Approximately 30 officers responded to the call in May 2023, then determined it was a swatting incident after finding no shooter and confirming that mosque staff was safe. In a statement, SCSO Sheriff Dennis Lemma said that “swatting is a perilous and senseless crime, which puts innocent lives in dangerous situations and drains valuable resources” by prompting a “substantial law enforcement response.”

Seminole County authorities coordinated with the FBI and Department of Justice to track the alleged “serial swatter” down, ultimately arresting Filion on January 18. According to SCSO, police were able to track down Filion after he allegedly “created several accounts on websites offering swatting services” that were linked to various IP addresses connected to his home address. The FBI then served a search warrant on the residence and found “incriminating evidence.”

Filion has been charged as an adult for a variety of offenses, including making a false report while facilitating or furthering an act of terrorism. He is currently being detained in Florida, CNN reported.

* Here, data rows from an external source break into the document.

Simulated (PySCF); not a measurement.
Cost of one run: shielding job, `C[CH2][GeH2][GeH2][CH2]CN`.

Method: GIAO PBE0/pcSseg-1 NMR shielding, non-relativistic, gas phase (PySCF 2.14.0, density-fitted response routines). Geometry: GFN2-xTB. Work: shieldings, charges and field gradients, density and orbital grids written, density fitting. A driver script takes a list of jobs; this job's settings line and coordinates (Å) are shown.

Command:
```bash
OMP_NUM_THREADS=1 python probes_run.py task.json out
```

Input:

Earlier this year, Sen. Rick Scott (R-Fla.) introduced legislation to “crack down” on swattings after he became a target at his home in December. If passed, the Preserving Safe Communities by Ending Swatting Act would impose strict penalties, including a maximum sentence of 20 years in prison for any swatting that lead to serious injuries. If death results, bad actors risk a lifetime sentence. That bill is currently under review by the House Judiciary Committee.

“We must send a message to the cowards behind these calls—this isn’t a joke, it’s a crime,” Scott said.

Last year, Sen. Chuck Schumer (D-NY) warned that an “unprecedented wave” of swatting attacks in just two weeks had targeted 11 states, including more than 200 schools across New York. In response, Schumer called for over $10 million in FBI funding to “specifically tackle the growing problem of swatting.”

Schumer said it was imperative that the FBI begin tracking the incidents more closely, not just to protect victims from potentially deadly swattings, but also to curb costs to law enforcement and prevent unnecessary delays of emergency services tied up by hoax threats.

As a result of Schumer’s push, the FBI announced it would finally begin tracking swatting incidents nationwide. Hundreds of law enforcement agencies and police departments now rely on an FBI database to share information on swatting incidents.

Coordination appears to be key to solving these cases. Lemma noted that SCSO has an “unwavering dedication” to holding swatters accountable, “regardless of where they are located.” His office confirmed that investigators suspect that Filion may have also been behind “other swatting incidents” across the US. SCSO said that it will continue coordinating with local authorities investigating those incidents.

“Make no mistake, we will continue to work tirelessly in collaboration with our policing partners and the judiciary to apprehend swatting perpetrators,” Lemma said. “Gratitude is extended to all agencies involved at the local, state, and federal levels, and this particular investigation and case stands as a stern warning: swatting will face zero tolerance, and measures are in place to identify and prosecute those responsible for such crimes.”